As Oman prepares to receive proposals for integrated hydrogen projects under its latest bidding round, its attentions are turning to the infrastructure and regulation needed to support developers’ plans.

In September, Oman’s state-owned OQ Gas Networks (OQGN) signed a memorandum of understanding (MOU) with Belgian energy infrastructure company Fluxys to explore potential strategic collaboration on the development of the sultanate’s hydrogen transportation infrastructure.

Separately, Hydrom, the government hydrogen company, included the installation of a 2,000km pipeline network in an outline of its wider plans to develop the common infrastructure required for the country’s expanding slate of green hydrogen production, conversion and export projects.

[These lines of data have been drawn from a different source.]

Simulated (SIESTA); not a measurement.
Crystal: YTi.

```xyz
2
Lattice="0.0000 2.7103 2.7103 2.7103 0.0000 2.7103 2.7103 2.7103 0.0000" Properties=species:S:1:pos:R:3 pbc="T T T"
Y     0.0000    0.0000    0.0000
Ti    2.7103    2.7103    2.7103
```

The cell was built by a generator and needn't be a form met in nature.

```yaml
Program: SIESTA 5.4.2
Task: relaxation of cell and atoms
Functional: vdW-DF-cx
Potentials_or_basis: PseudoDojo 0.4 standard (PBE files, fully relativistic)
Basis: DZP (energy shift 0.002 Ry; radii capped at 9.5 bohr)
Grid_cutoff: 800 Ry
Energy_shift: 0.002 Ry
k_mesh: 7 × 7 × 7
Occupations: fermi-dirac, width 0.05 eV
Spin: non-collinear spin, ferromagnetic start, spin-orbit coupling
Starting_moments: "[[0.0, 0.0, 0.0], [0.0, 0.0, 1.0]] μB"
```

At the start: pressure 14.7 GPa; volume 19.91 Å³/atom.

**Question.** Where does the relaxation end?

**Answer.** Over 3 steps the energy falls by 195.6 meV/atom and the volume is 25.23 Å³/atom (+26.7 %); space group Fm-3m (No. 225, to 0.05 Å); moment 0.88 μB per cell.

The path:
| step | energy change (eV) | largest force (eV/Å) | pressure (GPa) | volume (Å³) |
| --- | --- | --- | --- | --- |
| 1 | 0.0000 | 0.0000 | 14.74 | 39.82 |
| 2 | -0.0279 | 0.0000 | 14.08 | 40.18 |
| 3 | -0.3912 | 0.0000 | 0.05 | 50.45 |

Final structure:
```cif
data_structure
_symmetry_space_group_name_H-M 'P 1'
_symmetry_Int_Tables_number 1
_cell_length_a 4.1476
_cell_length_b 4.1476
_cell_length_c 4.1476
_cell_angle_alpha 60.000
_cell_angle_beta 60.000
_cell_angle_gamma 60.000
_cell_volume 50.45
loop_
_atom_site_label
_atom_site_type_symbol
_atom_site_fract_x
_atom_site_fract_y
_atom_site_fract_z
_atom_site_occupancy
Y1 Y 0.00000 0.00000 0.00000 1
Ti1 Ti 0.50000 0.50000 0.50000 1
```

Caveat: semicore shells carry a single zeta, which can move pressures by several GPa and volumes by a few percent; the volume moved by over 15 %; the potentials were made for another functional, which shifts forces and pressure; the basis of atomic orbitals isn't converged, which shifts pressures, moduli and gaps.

Oman’s national hydrogen strategy, published a year ago, calls for the sultanate to produce 1–1.25mt/yr by 2030. The IEA assessed in a report published in June that, based on the project pipeline, the sultanate would become the world’s sixth-largest exporter of the fuel and its derivatives by that year—a huge fillip for Muscat’s drive to make low-carbon hydrogen a bedrock of its economic diversification strategy.

1–1.25mt/yr – B2030 production target

Hydrom’s first bid round, concluded in March, allocated land in the Duqm area on the central east coast to the developers of six schemes with a potential 700,000t/yr of combined green hydrogen output. It is also auctioning three 340–440km² plots in the southern Dhofar governorate under a second round, which is due to conclude by April 2024.  Applications for prequalification are due by 8 October.

First round investors include BP, Shell and South Korean steel giant Posco. However, it is notable that none of the projects to which developers have provisionally committed have reached FID.

Lack of firm offtake deals required to make the schemes bankable is the central obstacle, but Muscat is also aware of the need for midstream infrastructure to smooth the path to construction and commissioning—and later to facilitate internal transfer of hydrogen to decarbonise domestic industry.

The attention to midstream development is running in parallel to the establishment of a solid legal and regulatory framework for the sector.

Pipelines

Speaking at an industry conference in London in mid-September, Hydrom Planning Manager Hafsa al-Subhi outlined the government’s infrastructure plans. In the first phase, scheduled for completion by 2030, a common-user hydrogen pipeline network would be installed at the three emerging hydrogen clusters: Duqm, Al-Jazir and Salalah, with a link between Al Jazir and Duqm.

By 2040, Duqm and Salalah would also be connected, and a so-called ‘hydrogen backbone’ laid to transport the fuel to Sohar, Oman’s main port and industrial city in the far north, where demand to decarbonise hard-to-abate industries such as steelmaking and cement will be greatest.

In the next decade, at the end of which production is due to have risen to 7.5–8.5mt/yr, the network would be expanded further, taking in Muscat.

While developers are responsible for installing the vast renewables capacity needed to power their projects’ electrolysers, and the internal pipelines connecting the schemes’ various upstream and downstream components, Hydrom will also construct other common infrastructure, including desalination plants and transmission lines, Subhi said.

The prospectus for OQGN’s IPO—which aims to raise some $551m in the biggest share sale for over a decade on the Muscat Stock Exchange—also reflects the government’s thinking around internal hydrogen transportation. It makes the case for dedicated pipelines, on the basis that adapting the existing 4,000km gas network to accept a blend of natural gas and hydrogen would be prohibitively costly at hydrogen levels of more than 10%. Another issue is the key customers, notably Oman LNG, require undiluted natural gas.

OQGN signed an MOU with Hydrom in June to collaborate on hydrogen pipeline development. The former’s mandate to take the lead was confirmed by the tie-up with Fluxys, which is working domestically to develop a cross-country hydrogen pipeline in Belgium and an open-access green ammonia import terminal at port of Antwerp-Bruges. Most projects on Oman’s slate call for converting the hydrogen to ammonia for export.